The second element in model manhood is strength of mind; we mean, at present, of the intellectual powers, rather than of the will or the affections. Mind is necessary to understand, to plan, to execute, to rule over Nature, ourselves, and ether men. In the case of our Saviour, goodness and knowledge were blended together.



III.
The third element in manhood is strength of will The manliest man, to our thinking, is the one who stands upright on his own feet, self-poised, not leaning on anyone else, thinking out his own thoughts, making up his own mind, adhering to his own purpose, master of himself, bending all his powers to his one aim, undismayed by difficulty, conquering opposition, resolute in suffering as vigorous in action, and so victorious in the end.



IV.
One more constituent of manly character is strength of heart. (F. H. Marling.)



Christ the model of the Christian life

I purpose to inquire, What, from the New Testament, was Christ’s own teaching respecting His relations to man?

1. Christ confirmed and enlarged the ethical truths which existed in His age. Whatever was just, and pure, and true, and good, from whatsoever quarter it may have been derived, and whether it was held by the Jews or by the enlightened heathen, was accepted at His hands. The moral precepts of the gospel were not originated by the Saviour when He came upon the earth. They belong to a system of natural ethics. They are the outworkings of natural laws which were made when man was made, and when the world was made. They were partly found out, they were imperfectly known, they shone dimly, before the coming of Christ; but they were unveiled at the time of Christ’s advent more perfectly, and accepted more fully, and carried back to their true source, and arranged so, with reference to their real character, as that they should become transcendently more fruitful than ever they had been in isolation and twilight under heathen civilization.

2. He delivered men from bondage to vehicles and forms of worship; not, however, that He might destroy these things, not that He might detach them from these things, but that He might deepen their sense of the truths and principles which these things had been employed to express. He taught that, whenever there was any conflict between the inward principle and any external law, or custom, or ordinance, the law, or custom, or ordinance, must go down. He taught that the physical must be subordinate to the spiritual, for whose sake it was originally created. He taught that the spirit was to be master of the flesh.

3. Our Saviour cleansed and amplified the knowledge of spiritual truth, and carried that truth far higher than it had ever gone before.

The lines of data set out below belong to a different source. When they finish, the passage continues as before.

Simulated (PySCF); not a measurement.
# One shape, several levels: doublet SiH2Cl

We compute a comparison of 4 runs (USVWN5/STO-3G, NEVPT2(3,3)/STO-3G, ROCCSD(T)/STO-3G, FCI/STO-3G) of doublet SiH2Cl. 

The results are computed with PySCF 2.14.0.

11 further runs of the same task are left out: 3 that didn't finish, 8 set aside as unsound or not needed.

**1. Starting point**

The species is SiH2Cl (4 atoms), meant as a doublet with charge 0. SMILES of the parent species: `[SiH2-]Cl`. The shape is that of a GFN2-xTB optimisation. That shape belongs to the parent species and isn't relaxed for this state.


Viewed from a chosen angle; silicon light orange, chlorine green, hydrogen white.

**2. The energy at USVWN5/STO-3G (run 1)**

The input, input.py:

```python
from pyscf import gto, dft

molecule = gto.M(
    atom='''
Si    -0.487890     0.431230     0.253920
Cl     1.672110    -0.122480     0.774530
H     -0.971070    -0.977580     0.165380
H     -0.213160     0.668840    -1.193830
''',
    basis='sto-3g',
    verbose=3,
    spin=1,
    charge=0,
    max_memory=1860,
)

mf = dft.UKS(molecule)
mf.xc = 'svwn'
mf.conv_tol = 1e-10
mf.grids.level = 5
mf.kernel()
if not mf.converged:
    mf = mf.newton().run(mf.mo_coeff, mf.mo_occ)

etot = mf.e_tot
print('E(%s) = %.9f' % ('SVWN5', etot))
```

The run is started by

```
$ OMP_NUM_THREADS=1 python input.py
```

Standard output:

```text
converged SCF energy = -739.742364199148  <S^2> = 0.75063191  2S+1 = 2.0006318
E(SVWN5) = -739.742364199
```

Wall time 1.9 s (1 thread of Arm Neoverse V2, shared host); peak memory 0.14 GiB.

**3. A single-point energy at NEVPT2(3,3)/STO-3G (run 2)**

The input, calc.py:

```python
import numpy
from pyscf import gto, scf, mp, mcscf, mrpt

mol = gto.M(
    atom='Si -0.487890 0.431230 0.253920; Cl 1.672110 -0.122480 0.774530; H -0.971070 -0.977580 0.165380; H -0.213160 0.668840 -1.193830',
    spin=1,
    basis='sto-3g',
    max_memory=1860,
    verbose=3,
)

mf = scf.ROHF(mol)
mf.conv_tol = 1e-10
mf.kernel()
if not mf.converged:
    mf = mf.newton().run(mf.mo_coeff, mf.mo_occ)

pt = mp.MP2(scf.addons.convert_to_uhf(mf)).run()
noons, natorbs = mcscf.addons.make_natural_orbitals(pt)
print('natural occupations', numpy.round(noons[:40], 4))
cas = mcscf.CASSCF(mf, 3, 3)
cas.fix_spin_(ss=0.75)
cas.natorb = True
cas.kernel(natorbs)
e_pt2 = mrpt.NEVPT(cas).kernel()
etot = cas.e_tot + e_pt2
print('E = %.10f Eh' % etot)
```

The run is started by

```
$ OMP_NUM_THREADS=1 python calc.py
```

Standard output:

4. He added to the realm of spiritual truths most important elements which had never before been clearly known. The nature of God; the certainty of immortality, etc.

5. More important than all was the fact of the vital intercourse between God’s soul and ours.

6. Christ came, by His sufferings and by His death, to open the way for the universal forgiveness of sin, and for redemption from it.

7. The last point that I shall make in this category is that Christ taught Himself to be Divine; and that His divinity is such a true divinity as makes it proper for men to offer, and for Him to receive, all that it is possible for a human soul to give to its God. (H. W. Beecher.)



The characteristic element of the Christian life

Love was the design of the Old Testament economy as much as it is of the New. But, while they contemplate the same thing, they do so from different points of view. The economy employed by the Old Testament to bring men up spiritually into that condition in which they should live by love, succeeded only in getting men to live by conscience. Christ came under new conditions, and with new influences, and re-asserted the grand truth that the economy of God in life began with the manifestation, first, of the Divine nature. He taught men that God was love; that love was the essential characteristic element of the Divine nature; not that there were not justice, and reason, and intelligence, and many noble attributes; but that these were all enfolded in love, and that they acted under the influence of love, which was the characteristic element of divinity. Christ’s own character, also, and His peculiar life work, were manifested round about this centre of love. For by love God sent Him; and He executed the errand on which He was sent in the spirit of self-sacrificing love.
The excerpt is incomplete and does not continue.